Tuesday, May 19, 2015

Hoops & Paperwork

I've always thought it was far too easy to get married in the U.S.; and significantly more tedious and costly to get divorced. Perhaps if we required a little more work on the front end, we wouldn't have so many of the second. That said,  I know I am no poster child for success in marriage. 

My apartment begins to empty!

I've been married twice, and divorced twice. My first marriage was the product of pressure and feeling as if I "should" do it. Having a nine month deployment around the corner seemed to be the extra umph to push me into it. Nice guy--but not someone I was in love with. My second marriage was for love--or rather, what I thought love was. It started honestly and innocently. It was real and true for my 25-year-old self and her limited understanding of love and life. As I look back on it now, it was a lot of lust and the time and opportunity to see it through. We began solid enough but failed to grow in parallel paths. I don't think two individuals creating a couplehood have to grow similarly, per se, but they should both be growing as individuals. It is our growth, our stretching beyond our beliefs about life and oneself that makes each of us interesting. And one should forever be fascinated by one's partner, I now believe.

And now....here I stand on the precipice of marriage #3. And I can't begin to tell you the hoops I have to jump through and the amount of paperwork required to apply to marry a Mongolian citizen. It is, as follows:

  • Statement about my "wish to marry a Mongolian";
  • Affidavit about current status of marriage (thus I have acquired CERTIFIED copies of my divorce decrees....not supplied by the courts, of course, as they require a separate charge!);
  •  Health analysis "such as Tuberculosis, Psychiatry, HIV, and STD." I'm hoping my HIV (required for the job) and TB tests, as well as a letter from my doc stating that I'm "in good health" will be satisfactory;
  • Criminal Record from the place you reside (Done....sent CBI a check last week and have my clean criminal report in hand);
  • Evidence that I have financial resources to support myself in Mongolia (ie. my contract from ASU);
  • Reference letter from local housing authority/governer (NO idea what this is yet!);
  • Reference letter from Immigration Office regarding my legal status in Mongolia; 
  • Notarized copies of passports;
  • Photos of each of us; 
  • OH...and everything has to be translated by the Translation Bureau. 
That's A LOT of paperwork. And I am doing my due diligence to be sure I have everything I need before I depart. (In addition to getting my Visa application mailed off to the Mongolian Embassy in DC tomorrow!)

I suspect some of you may be wondering....what makes this man, this relationship different? How will this marriage be different? Why might it succeed? 
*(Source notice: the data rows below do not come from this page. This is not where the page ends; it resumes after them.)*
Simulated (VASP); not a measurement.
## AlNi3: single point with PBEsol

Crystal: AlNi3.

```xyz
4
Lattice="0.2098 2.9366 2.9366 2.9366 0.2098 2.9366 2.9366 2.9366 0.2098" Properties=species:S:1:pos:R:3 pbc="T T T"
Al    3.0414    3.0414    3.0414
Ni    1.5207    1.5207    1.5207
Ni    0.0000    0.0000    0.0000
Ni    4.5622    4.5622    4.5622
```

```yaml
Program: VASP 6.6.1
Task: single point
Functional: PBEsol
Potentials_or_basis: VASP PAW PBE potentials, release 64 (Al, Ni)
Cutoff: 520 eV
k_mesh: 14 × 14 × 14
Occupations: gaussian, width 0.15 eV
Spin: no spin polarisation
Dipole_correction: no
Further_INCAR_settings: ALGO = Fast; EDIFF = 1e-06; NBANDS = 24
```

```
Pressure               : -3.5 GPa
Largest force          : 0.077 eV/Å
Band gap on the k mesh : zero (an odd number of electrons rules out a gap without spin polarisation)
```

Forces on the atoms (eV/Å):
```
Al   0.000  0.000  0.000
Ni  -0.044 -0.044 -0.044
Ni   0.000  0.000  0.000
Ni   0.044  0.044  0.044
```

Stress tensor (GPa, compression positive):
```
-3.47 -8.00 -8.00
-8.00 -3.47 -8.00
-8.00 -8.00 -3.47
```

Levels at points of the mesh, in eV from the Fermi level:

I can't foresee the future. I can't promise you it will. But what I can tell you is that for the first time in my life I feel fully known by a man. Zorig is my friend and companion. My lover and my mate. The person I want to share everything with (not true of previous mates--except one not realized and who passed on years ago). He is my present and our future. The past is simply the paths we traveled to find one another. The foundation of our relationship was built solidly on words that sprouted forth from our curiosity to know one another. And what a gift this year has been...while also being a certain kind of torture. In numbers, we have spent only 56 days together. Yet I would argue that our knowledge of one another speaks of years. This is not your ordinary story of couplehood. It is yet a mystery to me how someone from a different continent, country, and culture could know and understand me so intimately. I spent all my life dating Americans. And that Norwegian soldier I kissed in Sarajevo doesn't really count! I kinda wish I would have dated foreigners sooner....but then, I doubt they could measure up to Zorig! He's special in so many ways.....

So you tell me....how is it that someone 6,000 miles away seems to know my inner soul and heart better than anyone else I've ever met or known? I can't explain it. I can't make sense of it. But I do choose to embrace it and to pursue it. And I would encourage everyone I know, and love....to open your mind and your heart......to want and know that you deserve a soulful love. It's worth all the paperwork, and cold showers (see news article), and uncertainty, and adventure one can muster. 

I will jump every hoop presented to me because, at the end of each day I know that loving this man, and being loved by him, is what I'm meant to be doing in the here and now. I can't imagine a future without him. I can't see me--without him as my mirror. He is in my every breath, my every dream, my heartbeats. (Yes, Heather just got mushy on you all!) 

It should be like this......I feel (and he and I talk about feeling one another, across the miles and time and space--can you relate to that?). I will never be the same because of THIS LOVE...no matter its outcome. I am forever changed. Forever expanded. Forever more than I was before.